I have a partitioned table (using parquet) with full stats computed.
When i do the following:
- add a new timestamp column
- add a few new partitions
- issue a compute incremental stats (without stating which partitions to compute)
i assumed only the new partitions are scanned and the new column for every old partition.
What i see is that Impala is recomputing the full stats for the complete table and all columns.
The table contains almost 300 billion rows so this will take a very long time.
say the following:
If you use an ALTER TABLE statement to add a column, Impala rescans all partitions and fills in the appropriate column-level values the next time you run COMPUTE INCREMENTAL STATS.
i assumed that "appropriate column-level values" means only the new column values, am i reading this wrong?
Or is this not the correct Impala behaviour that i am seeing?
Thanks for any help/insight into this.
EDIT 2 hours later:
- I remember i also removed some 150 partitions before i altered the table and added the column. And after this
the total number of rows in the table (as shown by show partitions) was not correct (count(*) from table showed different lower number of rows)
What i did now is:
- cancel the update incremental stats query. is was <2% complete after almost 4 hours.
- added the stats for the new column manually with alter table t set column stats col_ts ('numDVs'='0', 'numNulls'='0');
This did not have the desired afffect a new update incremental stats query again started analyzing the entire table.

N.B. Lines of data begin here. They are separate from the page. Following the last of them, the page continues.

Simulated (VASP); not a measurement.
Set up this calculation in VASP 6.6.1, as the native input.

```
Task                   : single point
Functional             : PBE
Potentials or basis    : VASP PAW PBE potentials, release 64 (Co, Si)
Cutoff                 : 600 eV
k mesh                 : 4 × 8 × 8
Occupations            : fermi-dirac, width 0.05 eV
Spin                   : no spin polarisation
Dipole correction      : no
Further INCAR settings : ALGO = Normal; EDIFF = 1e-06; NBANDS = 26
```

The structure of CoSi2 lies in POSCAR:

- Then i calculated the stats for a single new partition by adding the PARTITION(...) clause to the update incremental stats query. (which i should not have to do)
- After this single partition was updated i ran the update incremental stats command again WITHOUT the PARTITION clause and now it only analyzed the new partitions and NOT the entire table!
The total number of rows in the table shown by "show partitions" is now correct.